After a summer break we’re back with a fresh round of small press interviews, talking to creators who are making waves in the British comics scene. We’re kicking off with Tim Bird, a Comica/Jonathan Cape award winner and critically-acclaimed cartoonist who himself was featured in Dirty Rotten Comics (way back in issue 4!). Tom spoke with Tim about his exploration of silver age comics, his collaborations with Luke James Halsall, and his Rock and Pop anthology.
TM: The Bullpen, which you worked on with Luke James Halsall for Avery Hill’s Readers: Volume 2, is a really touching – bordering on brutal – story set in the “Silver Age” of comics. What attracted you to that setting? Can you tell us more about it?
TB: Strangely enough I didn’t know very much about about the Silver Age of comics before I started working on The Bullpen. I grew up reading Tintin and Asterix, then moved over to American indie comics (Ghost World, Optic Nerve etc) as a teenager, without ever really getting into superheroes. Working on something I didn’t know much about was part of what drew me in – I find I get into a bit of a creative rut when I’m working on the same thing for long periods, so it was good to switch to something different.

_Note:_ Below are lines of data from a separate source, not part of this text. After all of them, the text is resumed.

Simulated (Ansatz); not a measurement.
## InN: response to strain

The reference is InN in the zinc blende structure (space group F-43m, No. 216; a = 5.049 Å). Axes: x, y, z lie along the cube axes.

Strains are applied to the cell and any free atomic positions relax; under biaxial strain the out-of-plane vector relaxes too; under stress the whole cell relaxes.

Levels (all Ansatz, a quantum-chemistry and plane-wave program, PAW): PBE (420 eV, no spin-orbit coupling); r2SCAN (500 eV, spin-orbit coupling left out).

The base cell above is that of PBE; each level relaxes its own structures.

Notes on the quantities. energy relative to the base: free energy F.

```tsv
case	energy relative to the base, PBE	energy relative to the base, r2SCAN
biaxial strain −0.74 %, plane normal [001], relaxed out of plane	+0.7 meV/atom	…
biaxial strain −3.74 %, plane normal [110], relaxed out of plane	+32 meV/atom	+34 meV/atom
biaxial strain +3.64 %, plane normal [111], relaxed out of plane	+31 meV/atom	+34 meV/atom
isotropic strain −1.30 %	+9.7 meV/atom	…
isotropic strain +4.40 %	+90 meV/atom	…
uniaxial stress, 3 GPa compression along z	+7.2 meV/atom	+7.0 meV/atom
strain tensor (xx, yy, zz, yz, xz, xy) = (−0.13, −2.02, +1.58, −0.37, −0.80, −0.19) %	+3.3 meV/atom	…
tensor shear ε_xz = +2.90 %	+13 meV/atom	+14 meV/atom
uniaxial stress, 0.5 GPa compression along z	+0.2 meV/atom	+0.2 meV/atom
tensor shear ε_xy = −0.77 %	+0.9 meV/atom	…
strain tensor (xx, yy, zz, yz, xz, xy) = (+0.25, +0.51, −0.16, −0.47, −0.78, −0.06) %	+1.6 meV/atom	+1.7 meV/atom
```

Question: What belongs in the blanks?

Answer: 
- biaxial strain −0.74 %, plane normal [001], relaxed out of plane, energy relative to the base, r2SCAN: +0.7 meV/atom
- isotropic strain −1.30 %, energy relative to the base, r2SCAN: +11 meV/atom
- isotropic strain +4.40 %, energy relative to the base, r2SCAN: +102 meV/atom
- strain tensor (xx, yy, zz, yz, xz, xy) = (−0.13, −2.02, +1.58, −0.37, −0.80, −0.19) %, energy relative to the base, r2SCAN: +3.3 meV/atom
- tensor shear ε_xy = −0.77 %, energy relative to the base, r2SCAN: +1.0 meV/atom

The main attraction to this project was the way Luke developed the characters, and how the story is as much about Jack and Bill’s family lives, as it is about their rivalries within the comics industry of the time. Luke incorporated scenes from The Nucleus (the comic Jack and Bill are working on in The Bullpen) into his script, which I thought was a really clever narrative technique. He’s a great writer, and I think working with him helped me develop my own writing and drawing style.
I’m a big fan of the aesthetic of the era that the story is set in – 1940s/50s New York. This made it lots of fun to draw!
TM: That’s quite interesting, as there seems to be a trend of people beginning with superheroes and then exploring indie titles as a gateway into alternatives. So now that you’ve explored this silver age era a little, is there anything that’s emerged from the experience? Such as stand out shocks or subtler traces that you can link back?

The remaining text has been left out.